The Charlotte News

Monday, January 5, 1942

FOUR EDITORIALS

Site Ed. Note: The front page and its continuation page today provide more bad news for Hitler, his armies continuing to be pounded back, away from Moscow, the suburbs of which had been in their barrel sights in early December, now pushed as much as 100 miles away. His generals continue either to be dismissed or resign as Napoleon XIV slowly retreats into deeper insanity. Among those rumored to be dismissed was General Oscar von Niedermayer, chief of the Eastern Department under General von Brauchitsch. (General Niedermayer's grandson, we are informed, attended Faber College in 1962, pledged a fraternity, and, in his spare time, formed and presided over his own chapter of the John Birch Society, into which were admitted only himself and his horse, all others having been deemed unduly suspect of Communist leanings, and eventually of course went to work for the White House in 1969, in charge of its plumbing facilities, which, being extensive, required considerable administrative talent. But all of that is only a rumor.)

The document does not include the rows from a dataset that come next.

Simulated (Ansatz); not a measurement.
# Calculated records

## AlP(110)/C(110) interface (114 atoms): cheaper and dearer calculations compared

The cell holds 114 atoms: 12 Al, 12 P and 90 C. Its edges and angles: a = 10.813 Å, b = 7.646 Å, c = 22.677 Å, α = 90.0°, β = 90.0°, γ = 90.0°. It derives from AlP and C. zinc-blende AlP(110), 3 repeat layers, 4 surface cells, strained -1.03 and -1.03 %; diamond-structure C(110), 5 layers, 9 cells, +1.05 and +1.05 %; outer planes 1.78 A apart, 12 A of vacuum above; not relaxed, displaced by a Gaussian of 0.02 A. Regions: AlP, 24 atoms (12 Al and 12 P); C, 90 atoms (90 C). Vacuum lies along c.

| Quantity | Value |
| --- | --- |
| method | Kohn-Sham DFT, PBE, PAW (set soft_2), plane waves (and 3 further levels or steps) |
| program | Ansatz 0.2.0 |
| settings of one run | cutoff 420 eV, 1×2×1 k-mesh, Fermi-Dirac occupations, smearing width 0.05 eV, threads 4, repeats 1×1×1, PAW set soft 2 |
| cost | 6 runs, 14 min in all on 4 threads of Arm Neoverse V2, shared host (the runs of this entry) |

To make matters worse, rumblings now were afoot from France indicating anti-Nazi stirrings within Vichy, charges even that Marshal Petain had deliberately stalled to allow Britain more time to build its military capability, essentially that he was staging a reverse Fifth Column movement, a difficult maneuver for grinding the gears in the process while the vehicle is still in forward motion. Time would not tend to favor or foster this conclusion, but such reports helped to establish the mental beachhead which would turn it into the reality.

On the editorial page today, Paul Mallon provides a nice synopsis of why the war in the Philippines was going badly, and apt to become worse, citing the agreement in 1922 at the Washington Naval Conference, with the former allies of World War I to disarm, including an agreement that the Japanese would not militarize the Mandates of the Caroline Islands and that the U.S. would not seek to arm the Philippines. Just how Mr. Mallon's admonition of the inevitable vulnerability of underground munitions bunkers and hangars squares with the picture on the front page of Saturday touting the impregnability of the underground munitions stores on Corregidor, packed with 10-inch shells waiting to be fired at the Japanese, we shall have to wait and see.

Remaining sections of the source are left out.